Credit cards have become a key part of the way we buy things, and they offer a lot of convenience and flexibility. (What’s in your wallet? Oh, so much purchasing power!) But all of that spending ability—which doesn’t have the same pain as parting with real money—can sometimes get us into trouble. And on top of that, there’s the interest and fees… it all adds up, and it’s easy not to notice it. So how much does a credit card cost, really? Let’s take a look at some of the key costs and things to consider about that credit card in your wallet.

1. Interest rates and APR

The interest charged on balances that aren’t paid off by the due date is one of the biggest costs of credit cards. The Annual Percentage Rate (APR) reflects the annualized cost of the money you’re borrowing, including interest and certain fees. To calculate the monthly interest, you can divide the APR by 12 and apply it to the outstanding balance. 

2. Grace period

Many credit cards offer a grace period, a set amount of time where no interest is charged on new purchases if the balance is paid in full by the due date. But cash advances are different—it’s important to remember that they usually start accruing interest immediately, with no grace period to protect you.

3. Minimum payments

Credit card statements specify a minimum amount that must be paid by the due date to maintain good standing. This amount is usually a small percentage of the outstanding balance. While paying the minimum keeps the account current, it leads to higher interest charges over time.

4. Compound interest

Credit card interest compounds, which means you’re not only paying interest on the original balance but also on any accumulated interest. This can massively increase your debt if you don’t manage it carefully.

5. Fees

Credit cards can come with all sorts of fees, including annual fees, balance transfer fees, and cash advance fees. These fees can quickly add up, and really increase the overall cost of using the card.
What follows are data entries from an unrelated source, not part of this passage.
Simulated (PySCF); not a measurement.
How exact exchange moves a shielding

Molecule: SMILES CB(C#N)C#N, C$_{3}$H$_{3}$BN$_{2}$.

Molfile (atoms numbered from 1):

6. Foreign transaction fees

If you use a credit card when you’re traveling outside the US, you might add foreign transaction fees to the mix, which are usually a percentage of the transaction amount. It’s really important  to factor in these fees when you’re calculating the total cost of purchases you make internationally.

7. Late payment fees

Missing a payment deadline usually leads to late payment fees. Even worse, late payments can result in an increased APR, meaning the card costs even more.

8. Rewards programs

While they’re not a direct cost, credit card rewards programs may influence spending behavior. (How many times have we all said ‘put it on the card so I can get the miles.”?) So sometimes we overspend just to get those rewards, when in reality we end up paying more than those rewards are worth.

9. Annual percentage yield (APY)

If you’re saving or investing the money you would have used to pay off your credit card balance, consider the potential earnings. You can compare the APY of your investment to the APR of your credit card debt to make a more informed decision about the best use for your money.

10. Creating a repayment plan

To minimize the costs of credit card usage, it’s a good idea to develop a repayment plan. Be sure you plan to make more than the minimum payment to reduce the principal balance faster and lower the interest charges you’ll have to pay.

The bottom line: credit card cost

Credit cards are convenient but can also come with substantial costs if you’re not extremely careful about using them and paying them off quickly. Understanding how interest is calculated, being aware of associated fees, and managing repayments are all vital to keeping credit card costs under control.